SELECT * FROM age_prepare_cypher($1, $2); weber CREATE (n:Flow {id: '2', created_at: '2024-07-26 13:22:24.289636 +0530 IST', updated_at: '2024-07-26 13:22:24.289636 +0530 IST'})
Error in creating vertice pq: function age_prepare_cypher(unknown, unknown) does not exist
SELECT * FROM age_prepare_cypher($1, $2); weber CREATE (n:Flow {id: '1', created_at: '2024-07-26 13:18:19.30531 +0530 IST', updated_at: '2024-07-26 13:18:27.125151 +0530 IST'})
Error in creating vertice pq: function age_prepare_cypher(unknown, unknown) does not exist

Although if I tried with the simple sql statement this used to work to an extent (till db got overloaded and gave up if i made >500 requests or so) which is fine.

Wanted to understand what is different with age since it must be using the same sql connection that the rdb was using so wanted to u nderstand the only thing I felt was different was the prepared statement being used. If not wanted to know how I can do this better.

jrgemignani commented 2 months ago

@ishaan812 age_prepare_string is meant to be called by a driver or something passing cstrings.

CREATE FUNCTION ag_catalog.age_prepare_cypher(cstring, cstring)
    RETURNS boolean
    LANGUAGE c
    STABLE
PARALLEL SAFE
AS 'MODULE_PATHNAME';
commit f49c322eee85e47e4cfe4a2b1cacdbe74c9f4496
Author: John Gemignani <jrgemignani@gmail.com>
Date:   Mon Nov 21 09:33:58 2022 -0800

    Add the ability to pass parameters to the cypher function

    Added the ability to pass parameters to the cypher() function via
    a function called age_prepare_cypher().

    This extra function is necessary because the cypher() function itself
    isn't actually executed - it is instead transformed and replaced. This
    means that it needs to have its input parameters resolved prior to
    that transform. However, parameters aren't resolved until the
    execution phase. So, another command to resolve them needs to run
    prior to the cypher() function call.

    This mainly impacts the drivers, which will need to be updated.

    Additionally, modified the golang driver as an example of this new
    usage.

    Added regression tests.
MironAtHome commented 2 months ago

@jrgemignani How hard would it be to make this function

CREATE FUNCTION ag_catalog.age_prepare_cypher(cstring, cstring)
    RETURNS boolean
    LANGUAGE c
    STABLE
PARALLEL SAFE
AS 'MODULE_PATHNAME';

return an handle to an prepared statement, so that it can be called using something like

select * from ag_catalog.age_execute_prepared_cypher(handle, parameter_map) as t(a agtype);

many times in a loop. The advantage being fairly obvious, on my mind. Once compiled statement called in the loop in theory should bring an significant performance improvement. The question regarding multiple threads will still remains. It's not related to multiple thread invocation. Only retention of execution plan using handle variable.

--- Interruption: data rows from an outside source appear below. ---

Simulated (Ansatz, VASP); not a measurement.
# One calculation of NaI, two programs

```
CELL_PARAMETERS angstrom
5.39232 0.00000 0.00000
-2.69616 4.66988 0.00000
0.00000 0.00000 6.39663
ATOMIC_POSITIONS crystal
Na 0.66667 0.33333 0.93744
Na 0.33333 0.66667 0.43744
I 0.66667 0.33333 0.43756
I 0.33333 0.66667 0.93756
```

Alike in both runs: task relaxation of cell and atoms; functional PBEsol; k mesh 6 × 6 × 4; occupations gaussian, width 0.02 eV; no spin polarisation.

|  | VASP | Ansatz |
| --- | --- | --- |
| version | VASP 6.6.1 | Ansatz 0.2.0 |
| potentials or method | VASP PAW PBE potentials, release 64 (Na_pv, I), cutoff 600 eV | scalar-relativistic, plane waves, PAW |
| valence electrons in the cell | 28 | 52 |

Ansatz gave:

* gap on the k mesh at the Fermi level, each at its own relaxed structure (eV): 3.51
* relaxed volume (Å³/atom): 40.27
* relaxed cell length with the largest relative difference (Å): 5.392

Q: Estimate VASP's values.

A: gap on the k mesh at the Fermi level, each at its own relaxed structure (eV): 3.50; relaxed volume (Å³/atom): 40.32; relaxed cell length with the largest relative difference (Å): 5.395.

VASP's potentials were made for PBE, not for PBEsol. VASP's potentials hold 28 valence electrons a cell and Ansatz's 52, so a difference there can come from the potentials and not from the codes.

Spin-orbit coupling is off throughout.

@ishaan812 I apologies for barging into question with my own, somewhat unrelated sideline. Hope it is accepted in vein of caring to make age graph database better :)

jrgemignani commented 2 months ago

@MironAtHome This command was added to fix a very specific security issue in the drivers. It allows the cypher() command to be parameterized and the wrapping to be separated from the parameters. It really isn't meant for anything else. Look at the Python and Golang drivers to see how it is used.

MironAtHome commented 2 months ago

Thanks John. I didn't realise it is actually working the way I asked. Took a bit more learning :)

jrgemignani commented 2 months ago

@MironAtHome Just understand that it wasn't intended nor expected to be used outside of this [security issue] context. So it may not work as expected. And, come to think of it, it may not work in parallel. I need to think about the latter.

The general idea behind it was to allow parameters to be passed to the cypher() function. The issue being that cypher($1, $2) doesn't work due to when parameters ($1, $2) are resolved (in the execution phase) and when they are needed (in the cypher parse phase which comes before the execution phase).

By using age_prepare_cypher($1, $2) the parameters are resolved at execution of this command and a global structure for that specific process is set up to contain, for one time only, the graph name and cypher command. The very next command needs to be cypher(NULL, NULL). Any other cypher command will error out and reset it. That next cypher(NULL, NULL) will then use those resolved parameters. The structure is then cleared so that it can be used again.

That is basically how the two commands work together age_prepare_cypher($1, $2) then cypher(NULL, NULL).

MironAtHome commented 2 months ago

@jrgemignani appreciate clarification and thank you John for your additional notes. Very - very nice and very helpful. @ishaan812 once again, thank you for your kindly letting me ask a few clarifying questions regarding this feature in your question.

ishaan812 commented 1 month ago

@MironAtHome Just understand that it wasn't intended nor expected to be used outside of this [security issue] context. So it may not work as expected. And, come to think of it, it may not work in parallel. I need to think about the latter.

The general idea behind it was to allow parameters to be passed to the cypher() function. The issue being that cypher($1, $2) doesn't work due to when parameters ($1, $2) are resolved (in the execution phase) and when they are needed (in the cypher parse phase which comes before the execution phase).

By using age_prepare_cypher($1, $2) the parameters are resolved at execution of this command and a global structure for that specific process is set up to contain, for one time only, the graph name and cypher command. The very next command needs to be cypher(NULL, NULL). Any other cypher command will error out and reset it. That next cypher(NULL, NULL) will then use those resolved parameters. The structure is then cleared so that it can be used again.

That is basically how the two commands work together age_prepare_cypher($1, $2) then cypher(NULL, NULL).

Oooo, makes sense now, So if I want to run it in parrallel I will have to run a cypher(NULL, NULL) after every age_prepare_cypher call.

Appreciated your help to help answer my question @MironAtHome

Edit: This practice is also causing other issues I think @jrgemignani. If I have various endpoints and if one of the queries goes wrong due to some error. That also means on the same connection the prepared function would not work on any other endpoints. Since I guess, we would have to call cypher(NULL,NULL) after the failed query.

ishaan812 commented 1 month ago

Hey @jrgemignani, sorry to tag you again on this but could you help me out with this question since it is not predicatable when the function breaks. How can I recover from this will it just be a cypher(NULL,NULL) if it breaks and it'll be fine?

jrgemignani commented 1 month ago

@ishaan812 The function resets if it isn't used immediately by the process that created it. However, I do see some issues with the logic it uses and will need to work on it once I finish this other higher priority issue.